Fake News Classification
In this tutorial I will be showing you guys how to develop and assess a fake news classifer using TensorFlow.
Initialization
The data source we will be using comes from Kaggle. The following code will load in the neccessary packages along with our data. We can also explore our dataset a bit as well.
import tensorflow as tf
import numpy as np
import pandas as pd
train_url = "https://github.com/PhilChodrow/PIC16b/blob/master/datasets/fake_news_train.csv?raw=true"
train_df = pd.read_csv(train_url)
train_df.head()

Making our dataset
Now we’ll make a TensorFlow dataset to hold our data. The dataset will have two inputs, the article text and title, along with one output, whether its fake or not. First we’ll have to remove ‘stopwords’ in our data such as ‘the’ or ‘as’ which don’t really help us in our analysis. After we have constructed our dataset we’ll batch it in order to speed up training time.
import nltk
nltk.download('stopwords')
from nltk.corpus import stopwords
def make_dataset(df):
#remove stopwords
stop = stopwords.words('english')
df['title'] = df['title'].str.lower()
df['text'] = df['text'].str.lower()
df['title'] = df['title'].apply(lambda x: ' '.join([word for word in x.split() if word not in (stop)]))
df['text'] = df['text'].apply(lambda x: ' '.join([word for word in x.split() if word not in (stop)]))
#make dataset
data = tf.data.Dataset.from_tensor_slices(
(
{
"title" : df[["title"]], #input
"text" : df[["text"]]
},
{
"fake" : df[["fake"]] #output
}
)
)
data = data.batch(100)
return data
Great! We have just now constructed our TensorFlow dataset. Now lets take 20% of our data and use it as a validation set
data = make_dataset(train_df)
#shuffles the data
data = data.shuffle(buffer_size = len(data))
#20% of data being used for validation set
train_size = int(0.8*len(data))
train = data.take(train_size)
val = data.skip(train_size)
#checking number of entries
len(train), len(val)
(180, 45)
Now lets see the base rate of our model, which is the accuracy of a model that always makes the same guess.
train_df.shape[0], train_df['fake'].sum(), train_df['fake'].sum() / train_df.shape[0]
(22449, 11740, 0.522963160942581)
As we can see above the base rate accuracy of our model is about 52%.
Creating models
Now lets create some models using TensorFlow to answer the question: When detecting fake news, is it most effective to focus on only the title of the article, the full text of the article, or both?
Our first model will just focus on the title only.

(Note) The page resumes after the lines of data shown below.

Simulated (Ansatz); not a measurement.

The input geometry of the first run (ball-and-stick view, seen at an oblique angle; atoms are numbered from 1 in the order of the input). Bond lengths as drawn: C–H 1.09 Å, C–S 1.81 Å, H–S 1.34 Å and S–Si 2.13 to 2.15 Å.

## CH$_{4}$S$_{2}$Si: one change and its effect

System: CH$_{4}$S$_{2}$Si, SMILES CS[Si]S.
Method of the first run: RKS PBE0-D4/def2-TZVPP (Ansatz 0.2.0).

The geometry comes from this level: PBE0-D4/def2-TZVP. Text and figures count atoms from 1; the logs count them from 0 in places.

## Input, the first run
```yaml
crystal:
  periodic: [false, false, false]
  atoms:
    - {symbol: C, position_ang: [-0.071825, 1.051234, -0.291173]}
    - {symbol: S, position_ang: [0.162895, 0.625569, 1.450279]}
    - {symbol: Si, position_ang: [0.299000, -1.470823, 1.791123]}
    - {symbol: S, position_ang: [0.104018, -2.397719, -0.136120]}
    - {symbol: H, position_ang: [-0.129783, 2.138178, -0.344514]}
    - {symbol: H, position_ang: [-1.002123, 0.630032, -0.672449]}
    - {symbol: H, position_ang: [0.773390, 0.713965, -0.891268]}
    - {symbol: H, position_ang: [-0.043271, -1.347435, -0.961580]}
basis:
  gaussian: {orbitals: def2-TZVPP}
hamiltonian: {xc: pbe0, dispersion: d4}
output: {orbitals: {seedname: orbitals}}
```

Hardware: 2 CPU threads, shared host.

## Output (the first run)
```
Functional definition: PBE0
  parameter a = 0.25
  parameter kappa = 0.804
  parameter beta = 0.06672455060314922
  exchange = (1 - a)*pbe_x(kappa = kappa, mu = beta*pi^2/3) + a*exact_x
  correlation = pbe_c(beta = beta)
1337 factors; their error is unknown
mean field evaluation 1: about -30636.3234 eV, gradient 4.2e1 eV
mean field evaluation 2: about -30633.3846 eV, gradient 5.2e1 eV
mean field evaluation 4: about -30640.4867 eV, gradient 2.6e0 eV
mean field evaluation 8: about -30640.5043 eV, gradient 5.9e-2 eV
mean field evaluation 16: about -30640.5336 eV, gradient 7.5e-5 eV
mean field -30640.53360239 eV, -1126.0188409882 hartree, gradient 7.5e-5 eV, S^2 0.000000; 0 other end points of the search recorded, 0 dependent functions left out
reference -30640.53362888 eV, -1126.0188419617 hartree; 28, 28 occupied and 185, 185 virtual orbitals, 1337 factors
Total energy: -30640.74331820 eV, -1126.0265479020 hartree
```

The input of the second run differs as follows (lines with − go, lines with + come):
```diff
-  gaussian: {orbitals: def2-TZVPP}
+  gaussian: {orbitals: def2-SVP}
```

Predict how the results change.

from tensorflow.keras.layers.experimental.preprocessing import TextVectorization
import re
import string
from tensorflow import keras
from tensorflow.keras import layers
from tensorflow.keras import losses
Now we’ll need to vectorize, which is the process of turning text into numbers. Then it can be fed into our model.
#preparing a text vectorization layer for tf model
size_vocabulary = 2000
def standardization(input_data):
lowercase = tf.strings.lower(input_data)
no_punctuation = tf.strings.regex_replace(lowercase,
'[%s]' % re.escape(string.punctuation),'')
return no_punctuation
title_vectorize_layer = TextVectorization(
standardize=standardization,
max_tokens=size_vocabulary, # only consider this many words
output_mode='int',
output_sequence_length=500)
title_vectorize_layer.adapt(train.map(lambda x, y: x["title"]))
As you can see in the above code that we first turned all the words lower case and then removed punctuation.
Next we’ll construct the layers of our machine learning model. The embedding layer will take our vectorized title and put them in a vector space that can place similar words together or make paterns in the direction between words. The dropout layer will help prevent overfitting of our data. The pooling layer will give a wholistic view of the data instead of just patterns that are near each other. The dense layer will then gather our data together.
title_input = keras.Input( #input layer
shape = (1,),
name = 'title',
dtype = 'string'
)
title_features = title_vectorize_layer(title_input)
title_features = layers.Embedding(size_vocabulary, 10, name = "title_embedding")(title_features) #10 dimension embedding layer
title_features = layers.Dropout(0.2)(title_features) #drop out 20% of data
title_features = layers.GlobalAveragePooling1D()(title_features)
title_features = layers.Dropout(0.2)(title_features)
title_features = layers.Dense(32, activation='relu')(title_features)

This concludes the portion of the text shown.